Before we jump into discussing a solution, could you please provide more info?

• Are you doing online (live) or offline data processing?
• Is it possible to pick the largest ndet and pad/retain/reuse input buffers of shape (ndet_max, len) with len from lens? This would cut the number of plans by a factor of 10 in your reproducer. The idea is you try to reuse the same plan with the largest batch size, pad the input, and truncated the output in the padded (batch) dimension.

Thanks very much for having a look.

Are you doing online (live) or offline data processing?

this is all offline (we process ~1 year of data at a time).

Is it possible to pick the largest ndet and pad/retain/reuse input buffers...

That's an interesting suggestion we might be able to do. We have freedom in how we group our data onto nodes (10K chunks in a run is common, usually split onto several compute nodes), but we have other pressures on how we organize things so it wouldn't be trivial.

I've got another thought which I'm going to test out. Except for the work areas, the plans themselves are tiny, so there's usually no need to evict any of them. Instead of keeping the plans ready to go, you could instead do something like have cupy malloc the work area when you call the fft and/or have an fft version where you pass in the work area as an extra argument. I think that should be fast (I'll let you know when I have a working version), and avoids a bunch of the thread/stream safety issues.

I tried out the assigning the work area at run-time, and couldn't tell a difference in speed. Since that worked, I tried one step further, which was to create the plans on the fly, and set the work area with cp.empty. For my size transforms, that only ran 0.5% slower than the pre-allocated setup. Honestly, if we had a flag that said "for arrays larger than X MB, compute the plan, and use cupy to malloc" for the plan cache, we'd have close-enough-to-ideal performance we'd be happy.

One important change (that nvidia told me I should have done from the beginning, but I hadn't read the cufft documentation closely enough) was that I switched the plan allocation. I had been calling cufftPlan1d, then setting auto_allocate to zero and nuking the workspace, but that means you allocate then free the work space. Instead, I switched to cufftCreate(plan), then called cufftSetAutoAllocation(plan,0) before calling cufftMakePlan1d (not cufftPlan1d). That avoids cuda ever making a work area, and sped up plan creation by a factor of 50.

Anyways, I've pushed the updated code, including the fully on-the-fly plan and work area allocation test. I didn't bother to destroy the plans after I used them, and 1800 memory-leaked plans without work areas in, the GPU was still running merrily along. Switching to run-time work area assignment for non-tiny arrays means you could probably afford a per-stream/thread plan cache and avoid pretty much all race conditions.

Let me know what you think, and happy to discuss more, but I think this is promising!

Since that worked, I tried one step further, which was to create the plans on the fly, and set the work area with cp.empty. For my size transforms, that only ran 0.5% slower than the pre-allocated setup.
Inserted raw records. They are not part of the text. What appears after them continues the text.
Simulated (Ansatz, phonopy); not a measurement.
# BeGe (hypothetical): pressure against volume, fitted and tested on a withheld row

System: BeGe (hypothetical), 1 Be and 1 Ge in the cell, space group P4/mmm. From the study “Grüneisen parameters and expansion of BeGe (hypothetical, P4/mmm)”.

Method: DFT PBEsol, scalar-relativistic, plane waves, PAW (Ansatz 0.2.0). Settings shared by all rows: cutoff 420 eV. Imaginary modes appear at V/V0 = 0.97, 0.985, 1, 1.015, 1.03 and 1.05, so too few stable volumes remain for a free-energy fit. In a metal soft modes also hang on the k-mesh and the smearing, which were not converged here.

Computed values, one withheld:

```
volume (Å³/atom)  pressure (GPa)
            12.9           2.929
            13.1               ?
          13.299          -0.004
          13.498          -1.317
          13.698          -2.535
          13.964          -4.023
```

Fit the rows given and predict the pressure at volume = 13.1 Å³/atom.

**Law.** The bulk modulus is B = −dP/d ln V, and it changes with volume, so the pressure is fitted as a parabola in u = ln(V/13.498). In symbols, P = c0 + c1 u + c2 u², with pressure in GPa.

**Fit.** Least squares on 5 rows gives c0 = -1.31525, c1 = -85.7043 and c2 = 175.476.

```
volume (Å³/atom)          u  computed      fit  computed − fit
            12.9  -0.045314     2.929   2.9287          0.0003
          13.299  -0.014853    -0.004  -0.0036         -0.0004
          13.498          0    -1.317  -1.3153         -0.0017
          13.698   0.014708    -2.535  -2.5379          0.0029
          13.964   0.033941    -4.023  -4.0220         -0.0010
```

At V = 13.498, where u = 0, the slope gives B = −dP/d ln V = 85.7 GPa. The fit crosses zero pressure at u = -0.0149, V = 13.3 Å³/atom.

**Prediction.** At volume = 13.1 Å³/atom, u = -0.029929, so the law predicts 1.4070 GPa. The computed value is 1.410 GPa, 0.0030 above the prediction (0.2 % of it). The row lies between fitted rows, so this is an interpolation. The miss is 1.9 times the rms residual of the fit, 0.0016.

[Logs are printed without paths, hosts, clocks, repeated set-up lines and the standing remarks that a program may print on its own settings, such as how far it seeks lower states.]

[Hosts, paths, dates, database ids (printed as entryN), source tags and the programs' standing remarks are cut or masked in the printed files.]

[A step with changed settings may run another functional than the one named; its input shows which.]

I am not sure I follow this. Could you elaborate? This is precisely what CuPy currently does with your example (full of cache misses and no cache hit).

Instead, I switched to cufftCreate(plan), then called cufftSetAutoAllocation(plan,0) before calling cufftMakePlan1d (not cufftPlan1d).

We already do this in our Plan1d and other plan objects too.

I am not sure I follow this. Could you elaborate? This is precisely what CuPy currently does with your example (full of cache misses and no cache hit).

The penalty from a cache miss is not from generating the plan, it's from cuda allocating the work area for the plan when cuda creates it. If instead you have cuda create a plan without a work area, and use a cupy-allocated array for the work area, the penalty for a cache miss becomes tiny (shrinks by two orders of magnitude for me). For large arrays, it's so small that there's no benefit to even having a pre-computed plan, as long as cupy allocates the work area instead of cuda (thanks, BTW, for pointing out how fast the cupy malloc is. I hadn't appreciated that until you told me).

We already do this in our Plan1d and other plan objects too.

In practice, calling Plan1d does seem to allocate the work area, at least by default (see new script test_cache_sizes.py in same repo). If there is a way to call Plan1d so it doesn't create a work area, I couldn't find it in the documentation, and my guess of adding "work_area=None" as an argument didn't work. If there is a way to do this and you could point me to documentation and/or an example script, I'd be very grateful. That would solve everything for us.

The penalty from a cache miss is not from generating the plan, it's from cuda allocating the work area for the plan when cuda creates it. If instead you have cuda create a plan without a work area, and use a cupy-allocated array for the work area, the penalty for a cache miss becomes tiny (shrinks by two orders of magnitude for me).

This is not true. As I said, CuPy already turned off cuFFT's auto allocation of workarea, and instead drew memory from CuPy's mempool. The time is all spent in constructing a cuFFT plan via cuFFTMakePlan1d inside Plan1d(), which is known very costly.

For large arrays, it's so small that there's no benefit to even having a pre-computed plan,

This is again not true for the aforementioned reason.

In practice, calling Plan1d does seem to allocate the work area, at least by default

Yes, but the workarea is allocated from CuPy's mempool, not done by cuFFT or explicitly calling cudaMalloc. So it's fast and you too observed it.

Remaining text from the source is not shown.